Shingle Tear-Off Tools: A Guide to Saving Time, Money, and Your Body

Tips & Tricks By Ken Collister

The right tools can make us faster, stronger, and more profitable. When it comes to shingle tear-off tools, there are many that can improve the shingle tear-off process, but most don’t live up to their claims. We’ve tried many of them and here are the tools we’ve found most helpful during a shingle roof tear-off. We’ve broken our list of recommendations down into five categories.

Five types of shingle tear-off tools

1. Prying Spades:

Prying spade’s fall into a few categories. The first is pitchforks. Some roofers prefer prying off old shingles with a pitchfork but the drawback is the nails don’t always come out along with the shingles. In situations where the nails are very difficult to remove, some roofers find it easier to remove all the shingles and go back and nail down the nails.

The next type of tear off bar would be the large wide faced steel spade such as the shingle eater. These bars work well when tearing off shingles on top of a plywood roof deck or shingles that have into sections before tearing off. The wide face enables the laborer to tear off more area but the wider face puts more resistance against the bar because there are more nails to pry out.

Red Ripper

Red Ripper

Another type of bar is the smaller faced tear-off spade such as the Red Ripper. These bars work well for tearing off shingles where the nails are difficult to remove. They are light and have a D handle so they are easy to maneuver. They have teeth on the front and back of the bars base so it’s possible to pry off in either direction. This comes in handy when tearing off in confined areas such as roof returns. These tear-off tools also have tapered teeth which make it easier to remove shingles stuck to ice shield or to pry underneath flat roofing materials.

The third type of spade is like the last but has a built in wedged heel for added prying leverage. The trade off of the wedge is that it alleviates the teeth in the back side of the bars base.

Another type of roofing spade is the mechanical (pneumatic) type. This saves the operator the energy of having to pry manually. These tools work best in open areas and where the roof deck is smooth and not sloped too much.

2. Power Saws:

The power saw is another shingle tear-off tool worth considering. The old adage “divide and conquer” holds true, especially when there are two or more layers of shingles. It’s the same solution commercial roofers use with gas powered roof cutters. The cut lines make easy entry points for any tear off tool. They also eliminate the need of breaking through the shingles with a roofing spade.

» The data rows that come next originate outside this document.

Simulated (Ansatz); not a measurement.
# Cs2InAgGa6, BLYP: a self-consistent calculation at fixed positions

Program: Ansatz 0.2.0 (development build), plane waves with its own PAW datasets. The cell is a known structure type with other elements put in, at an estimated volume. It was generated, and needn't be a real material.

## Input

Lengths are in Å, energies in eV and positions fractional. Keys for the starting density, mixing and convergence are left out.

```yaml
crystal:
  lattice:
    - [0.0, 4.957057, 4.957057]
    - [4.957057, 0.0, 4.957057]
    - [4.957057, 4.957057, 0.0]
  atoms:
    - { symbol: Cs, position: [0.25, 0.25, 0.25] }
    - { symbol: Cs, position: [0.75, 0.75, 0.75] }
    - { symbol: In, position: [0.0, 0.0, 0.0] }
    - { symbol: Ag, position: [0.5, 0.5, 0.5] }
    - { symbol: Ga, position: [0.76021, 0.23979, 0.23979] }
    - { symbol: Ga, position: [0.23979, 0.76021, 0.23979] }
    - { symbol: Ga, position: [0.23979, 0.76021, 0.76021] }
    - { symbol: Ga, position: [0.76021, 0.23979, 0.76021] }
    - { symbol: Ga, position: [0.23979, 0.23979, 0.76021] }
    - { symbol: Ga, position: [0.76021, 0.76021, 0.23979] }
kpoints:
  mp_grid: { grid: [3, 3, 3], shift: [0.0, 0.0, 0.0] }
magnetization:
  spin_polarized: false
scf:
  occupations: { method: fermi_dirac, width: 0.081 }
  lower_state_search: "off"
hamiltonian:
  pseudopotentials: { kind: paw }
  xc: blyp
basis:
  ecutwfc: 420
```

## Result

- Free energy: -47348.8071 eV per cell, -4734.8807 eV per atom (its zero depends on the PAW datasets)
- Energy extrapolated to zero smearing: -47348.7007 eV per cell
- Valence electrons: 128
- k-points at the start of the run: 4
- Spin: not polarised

One of the biggest advantages of using a power saw is clean up. Shingles cut into sections hold together which makes clean up quick and easy. The problem is that traditional saw blades cannot hold up cutting through shingles. They gum up, or warp, or lose their teeth. They just aren’t designed to cut through shingles.

To solve this problem, we have designed two 7 ¼ inch circular blades for cutting through shingles and other flat roofing materials. We call them BigBlue™ Demolition Blade 3T and 5T respectively. Their unique design allows roofers to cut for a long time without having to unclog the saw or change blades. BigBlue™ 3T is designed for flat roofing such as tar and gravel roofs. BigBlue™ 5T is designed for demolition of shingles – including roof decking.

Along with saw blades we have developed a tool that makes long cuts made easier, safer, and faster. RipCart™ is a demolition tool that allows you to make cuts without hunching or crawling. Users set the blade depth, walk behind the cart like a push lawn mower, and easily control the circular saw. Like pneumatic roofing spades, the RipCart has slope limitations.

3. Magnets:

Roofing magnets are not only handy for ground clean up but also for cleaning off the roof. We find them especially useful on 1 x 6 roof decks where the nails get lodged between the cracks. Rolling magnets are the quickest, but make sure to secure them when they are not in use so they don’t roll off the roof.

4. Hand Tools & Air Chisel:

Hammers and flat bars are a given for cleaning tar off plumbing stacks and chimneys. Another economic tool for these tasks is the air chisel which only costs about $30.00.

5. Flat Shovels and push brooms:

Flat shovels (farmers grain shovels with the D handle) and push brooms are a must for clean up. We have found that push brooms that include a plastic squeegee are great at knocking nails loose from the roof deck. This can save a time as well as your back.

We realize that many roofers are already set in their shingle tear-off tools and techniques. But, we encourage you to keep an open mind, because not all shingle roof tear-offs are the same.